BikeDC Homebody

Over the last month, I spent many days traveling outside of D.C.– away from Felkerino, the office, and the daily bike commute.

I suppose a change of scenery is a good thing. It’s always interesting to have a brief window into life outside the city.

Generally, though, my time away made me homesick. I longed for the freedom of bicycling or running around under my own power.

Nuu Muu run on the Mall

I missed my daily conversations with the Potomac River. We don’t generally talk at length, but I always like checking in.

The gardens along the Mall kept growing without me, and I couldn’t keep track of which flowers had been recently planted.

Sometimes I think we’re conditioned to despise routine. “Get out of your rut!” people say.

But routine does not always translate to rut.

Surly LHT and Potomac

The longer I live in D.C., the more I appreciate its simple pleasures–

an unobstructed view of the water,
the wildflowers some call weeds,
tranquil early mornings by the monuments,
the sweaty warmth of work commutes before midday’s “heat emergency” temperatures.

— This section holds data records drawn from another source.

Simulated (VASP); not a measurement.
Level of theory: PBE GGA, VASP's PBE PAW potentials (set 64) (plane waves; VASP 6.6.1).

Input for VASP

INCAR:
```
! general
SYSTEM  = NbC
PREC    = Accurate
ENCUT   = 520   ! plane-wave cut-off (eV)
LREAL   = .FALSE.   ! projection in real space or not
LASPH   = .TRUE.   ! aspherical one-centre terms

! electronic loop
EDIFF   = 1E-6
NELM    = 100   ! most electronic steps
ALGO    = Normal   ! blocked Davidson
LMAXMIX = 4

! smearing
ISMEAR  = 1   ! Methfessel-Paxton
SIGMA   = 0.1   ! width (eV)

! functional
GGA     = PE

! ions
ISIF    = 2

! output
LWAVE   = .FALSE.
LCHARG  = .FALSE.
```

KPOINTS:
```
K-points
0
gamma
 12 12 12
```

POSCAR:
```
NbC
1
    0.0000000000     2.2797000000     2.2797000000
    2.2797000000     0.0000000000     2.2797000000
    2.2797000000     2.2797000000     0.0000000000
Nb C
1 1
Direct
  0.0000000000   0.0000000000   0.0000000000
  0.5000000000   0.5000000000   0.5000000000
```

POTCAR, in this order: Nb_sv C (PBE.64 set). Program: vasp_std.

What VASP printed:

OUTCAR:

I know these pleasures because I live an immersive existence in the city– on my bike, on my two feet.

Nothing separates me from my surroundings. Little changes are noticed.

Pavement does not limit my path, and routine does not become rut.

I’m free in the city, exploring the ever-changing everyday.

A BikeDC homebody. It’s so nice to be back.


  1. Well spoken! This post resonates with me. In former life as federal agent, spent life traveling heavily, living in hotels/motels/rental cars/airplanes for years at a time with a weekend maybe every 30 days to return home in time to catch the redeye out Monday for the next 30. Now, I supervise the humming birds in the morning, feel whether the flowers need watering, commune with my bikes. The sweetness of routine, its intimacy, is way underrated! Thank you for sharing. Jim Duncan

    Liked by 1 person

    • I cannot imagine that kind of travel, when life is basically on-the-road. I think it would be tough to maintain balance. I like that the travel I do now is not a regular part of my work. It helps me appreciate home, but it’s not so much that I become resentful (for the most part!).


  2. I had to laugh at “heat emergency”! But it’s true. I used to live right below you, In Richmond. That summer heat is oppressive and dangerous.

    Over the last month I’ve been working out of town 5.5 days a week. Being home for a day and a half sucks. I try to squeeze in a ride through some of my favorite haunts to unwind, and remind my cats that they do still have a human, then I’m back on the road. Unfortunately when this project is done I have to move out of state! So it looks like coming home to familararity is going to be a ways off.